While most of the above capabilities are part of existing data management platforms for the enterprise, one important capability that is part of data fabric platform is the data virtualization.
Data virtualization creates a data abstraction layer by connecting, gathering, and transforming data silos to support real-time and near real-time insights. It gives you direct access to transactional and operational systems in real-time whether on-premise or cloud.
The following is one of the basic implementations of data virtualizations whereby an external data source is queried natively without actually moving the data. In the below example, a Hadoop HDFS data source is queried from a data fabric platform such that the external data can be integrated with other data.
While this kind of external data source access it there for a while, data fabric also aims to solve the performance issues associated with the data virtualization. Some of the techniques used by data fabric platforms are:
- Pushes some computations to the external source to optimize the overall query
- Scales out computer resources by providing parallelism
As explained earlier, one another critical capability of data fabric platforms is its ability to integrate data from multi cloud providers. This is at the early stages as different cloud platforms have different architecture and no uniform way of connectivity between them. However, this feature will grow in the coming days.
Advanced Use Cases
Data fabric should support advanced use cases like Customer 360, Product 360, etc. These are basically comprehensive view of all linkages between enterprise data typically implemented using graph technologies. Since data fabric supports graph databases and graph queries as an inherent feature, these advanced linkages are part of the data fabric platform.
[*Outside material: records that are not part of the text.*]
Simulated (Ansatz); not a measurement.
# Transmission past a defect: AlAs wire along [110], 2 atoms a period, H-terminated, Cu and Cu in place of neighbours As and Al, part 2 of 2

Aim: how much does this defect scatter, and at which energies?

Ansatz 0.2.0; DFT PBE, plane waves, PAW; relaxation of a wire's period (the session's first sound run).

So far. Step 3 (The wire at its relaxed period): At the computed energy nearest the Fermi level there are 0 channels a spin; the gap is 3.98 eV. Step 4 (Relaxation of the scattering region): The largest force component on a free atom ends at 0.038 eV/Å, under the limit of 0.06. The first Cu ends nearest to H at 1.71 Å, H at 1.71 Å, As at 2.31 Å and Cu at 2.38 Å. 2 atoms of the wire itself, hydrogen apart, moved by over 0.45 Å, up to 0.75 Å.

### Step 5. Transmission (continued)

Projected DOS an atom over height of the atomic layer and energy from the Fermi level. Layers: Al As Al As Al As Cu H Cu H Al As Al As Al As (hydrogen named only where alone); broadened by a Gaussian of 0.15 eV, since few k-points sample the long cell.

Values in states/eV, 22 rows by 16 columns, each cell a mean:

Data fabric platforms should also focus on data sharing, not within the enterprise but also across enterprise. While focus on API management helps with data sharing, this functionality has to be enhanced further as data sharing also needs to take care of privacy and other data governance needs.
While the earlier platforms similar to data fabric have worked on the enterprise data warehouse as a backbone, data fabric utilizes a data lake as it is the backbone. A data lake is a centralized repository that allows you to store all your structured and unstructured data at any scale. You can store your data as-is, without having to first structure the data, and run different types of analytics – from dashboards and visualizations to big data processing, real-time analytics, and machine learning to guide better decisions.
Data Fabric Players
At the time of writing this article, there are no ratings from Gartner in the form of magic quadrant for Data Fabric Platforms.
Based on industry trends, following are few of the major players:
- Denodo Technologies
- Cambridge Semantics
While the detailed explanation and architecture of these platforms can be covered in a subsequent article, a sample building blocks of Talend data fabric platform is illustrated in the below diagram.
Enterprises can also think of building their data fabric platform by combining the best of features of various individual components. For example, from the Microsoft ecosystem perspective:
- SQL Server Big Data Clusters has data virtualization capabilities
- Azure Purview has data governance and metadata management capabilities
- Azure Data Lake Storage provides data lake capabilities
- Azure Cosmos DB has graph database engine
- Azure Data Factory has data integration features
- Azure Machine Learning and SQL Server have machine learning capabilities
However, as evident, we are yet to see strong products and platforms in the areas of multi cloud data management, especially data virtualization across cloud providers in a performance focused manner.